Michael Koploy of on-line technology consulting company Software Advice recently asked me, together with four other people from the Business Intelligence / Data Warehousing community, to contribute some definitions of commonly-used technology jargon pertinent to our field. The results can be viewed in his article, BI Buzzword Breakdown. Readers may be interested in the differing, but hopefully complementary, definitions that were offered.
In jockeying for space with my industry associates, only one of my definitions (that relating to Data Mining) was used. Here are two others, which were left on the cutting room floor. Maybe they’ll make it to the DVD extras.
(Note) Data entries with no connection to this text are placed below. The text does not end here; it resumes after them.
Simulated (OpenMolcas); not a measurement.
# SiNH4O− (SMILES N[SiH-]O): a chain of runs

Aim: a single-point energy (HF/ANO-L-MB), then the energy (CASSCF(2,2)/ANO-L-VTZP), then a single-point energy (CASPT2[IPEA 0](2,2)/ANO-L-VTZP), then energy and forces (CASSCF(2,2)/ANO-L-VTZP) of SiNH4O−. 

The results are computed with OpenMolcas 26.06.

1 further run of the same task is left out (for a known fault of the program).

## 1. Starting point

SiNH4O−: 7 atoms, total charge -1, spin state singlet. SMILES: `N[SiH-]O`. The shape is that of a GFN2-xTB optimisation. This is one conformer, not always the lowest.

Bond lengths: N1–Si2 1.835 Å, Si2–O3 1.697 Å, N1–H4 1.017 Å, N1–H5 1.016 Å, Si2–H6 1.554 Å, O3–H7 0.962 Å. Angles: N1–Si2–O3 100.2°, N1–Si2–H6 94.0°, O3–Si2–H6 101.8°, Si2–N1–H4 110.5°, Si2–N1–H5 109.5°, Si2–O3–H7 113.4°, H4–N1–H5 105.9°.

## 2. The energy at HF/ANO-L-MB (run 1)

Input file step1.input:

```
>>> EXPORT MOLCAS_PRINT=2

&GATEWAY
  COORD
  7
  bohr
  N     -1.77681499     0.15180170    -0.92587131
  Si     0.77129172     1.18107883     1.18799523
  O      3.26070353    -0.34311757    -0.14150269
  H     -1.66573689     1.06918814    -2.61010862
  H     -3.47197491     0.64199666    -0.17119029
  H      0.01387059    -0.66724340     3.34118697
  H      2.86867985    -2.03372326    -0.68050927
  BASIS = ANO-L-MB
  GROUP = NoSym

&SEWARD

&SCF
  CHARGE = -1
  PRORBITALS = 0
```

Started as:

|Big Data||Rather than having the entirely obvious meaning, has come to be associated with a set of technologies, some of them open source, that emerged from the needs of several of the major on-line businesses (Google, Yahoo, Facebook and Amazon) to analyse the large amount of data they had relating to how people interact with their web-sites. The area is often linked to Apache Hadoop, a low-cost technology that allows commodity servers to be combined to collectively to store large amounts of data, particularly where the structure of these varies considerably and particularly where there is a need to support unpredictably-growing volumes.|
|Data Warehouse||A collection of data, generally emanating from a number of different systems, which is combined to form a consistent structure suitable for the support of a variety of reporting and analytical needs. Most warehouses will have an element of data stored in a multi-dimensional format; i.e. one that is intended to support pivot-table like slicing and dicing. This is achieved using specific data structures: Fact tables, which hold figures, or measures (like profit, or sales, or growth); and dimension tables, which hold business entities, or dimensions (like countries, weeks, product lines, salesman etc.). The dimensions are often nested into hierarchies, such as Region => Country => City => Area. Warehouse data is generally leveraged using traditional reports, On-Line Analytical Processing (OLAP) and more advanced analytical approaches, such as data mining.|
The above comments are perhaps most notable for representing my first reference to the latest information hot topic, the rather misleadingly named Big Data. To date I have rather avoided the rampaging herd in this area – maybe through fear of being crushed in the stampede – but it is probably a topic to which I will return once there is less hype and more substance to comment on.